How to desensitise a dog to grooming
Train your dog to be relaxed and comfortable when you need to brush them or clip their nails!
It’s no fun to try and restrain a wriggly or uncomfortable dog so that you can brush the mats out of their fur or trim their nails, but these things need doing sometimes right? Today I’ve got some tips on desensitising a young puppy to being groomed (the ideal scenario if you’re lucky enough to have a young pup that hasn’t yet developed an aversion). But don’t worry, I’ve also got advice on how to treat an existing sensitivity to grooming in an older dog!
Desensitising a puppy to grooming
Here I show how you can start to desensitise a young pup to being groomed. It’s all about starting when they are young (ideally before 12 weeks), and using the clicker and food rewards to keep pup distracted while you introduce grooming experiences such as brushing, handling the tail and nails etc. In the very early stages, you just click and reward as they accept you touching and handling different parts of their body – back, ears, mouth, feet etc. Then you gradually introduce tools like a brush or nail clippers, always starting slow and click and rewarding continuously if she handles the touch without reacting too much.
Treating existing sensitivity to grooming in older dogs
If you have an older dog that already dislikes being groomed, the technique is a bit different. You will still use the clicker and high value food rewards, but you’ll need to go much more slowly.

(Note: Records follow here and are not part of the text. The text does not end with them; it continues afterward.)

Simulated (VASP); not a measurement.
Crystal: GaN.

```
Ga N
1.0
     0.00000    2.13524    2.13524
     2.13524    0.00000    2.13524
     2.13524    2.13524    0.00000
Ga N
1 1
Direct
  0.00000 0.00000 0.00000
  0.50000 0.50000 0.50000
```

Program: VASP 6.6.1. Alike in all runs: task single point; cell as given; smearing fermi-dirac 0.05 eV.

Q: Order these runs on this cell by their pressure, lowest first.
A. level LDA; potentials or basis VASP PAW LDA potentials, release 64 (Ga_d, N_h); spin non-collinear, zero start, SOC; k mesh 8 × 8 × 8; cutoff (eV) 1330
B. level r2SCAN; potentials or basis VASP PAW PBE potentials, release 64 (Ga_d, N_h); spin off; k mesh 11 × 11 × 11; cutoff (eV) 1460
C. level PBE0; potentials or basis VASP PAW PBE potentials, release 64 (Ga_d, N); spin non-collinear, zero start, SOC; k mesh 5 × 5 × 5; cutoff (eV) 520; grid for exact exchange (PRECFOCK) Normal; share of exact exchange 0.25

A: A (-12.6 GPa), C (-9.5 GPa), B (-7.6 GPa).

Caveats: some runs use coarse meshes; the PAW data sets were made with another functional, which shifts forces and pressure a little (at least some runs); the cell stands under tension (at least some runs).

- First, introduce the clicker if you haven’t already and use it to teach some basic commands such as Sit and Down so your dog understands how the clicker works and what it means. Check out this blog on how to introduce a clicker.
- Ensure your dog is nice and hungry for this training. Skip breakfast and use high value food rewards!
- Clip your dog up to a clip station to keep her in one place (or put smaller dogs up on a table). Start by doing some Sit and Zen Down commands using the clicker and food rewards to get her focused on you and the treats, and in a calm learning state.
- Begin by patting your dog gently as you click and reward, with the grooming tool such as a brush sitting nearby
- Then begin to brush your dog with the back of the brush, not the bristles, starting on the chest area as this is the least intimidating. Click and reward for relaxed, non-vocal responses. Move to the back area if your dog is coping well.
- Gradually move to brushing lightly with the bristles, always clicking and rewarding your dog if she is quiet.
- Gradually begin to brush more vigorously as you click and reward.
- Always wait until your dog is coping and accepting treats before moving to the next stage. You’ll need to work at the edge of your dog’s comfort level, so she may be a bit uncomfortable as you progress but if she’s accepting treats, then she’s coping. If she stops taking treats, move back a step.
- Some dogs do well if you groom them in the bath or shower, and smear peanut butter on the wall for them to lick off as you do it. Or you can buy a Lickimat!
Use the same technique when desensitising your dog to having their nails clipped.
Start with some calming Zen Down and Sit commands using a clicker and food rewards
- Click and reward your dog as you handle their paws and nails, initially without the clippers
- Then do the same with the clippers nearby and in sight, but still don’t use them
- Then touch your dog’s paws and nails with the clippers as you continue to click and reward with high value treats. Don’t yet actually clip the nails, just touch the nail clippers to their paw and nails area
- When your dog is coping well with this, begin to do some very gentle clipping – only clip the very thinnest tip so there is no chance you’ll hurt your dog. Click and reward as you go.
- You may do this over a few different sessions to gradually ease your dog into it, particularly if your dog is already reactive to even the sight of the nail clippers
If your dog is seriously phobic or sensitive, our Virtual Dog School covers desensitisation training in greater detail, including how to get your dog in a Learning State so that she is focused enough to progress with this training. To learn more, click here.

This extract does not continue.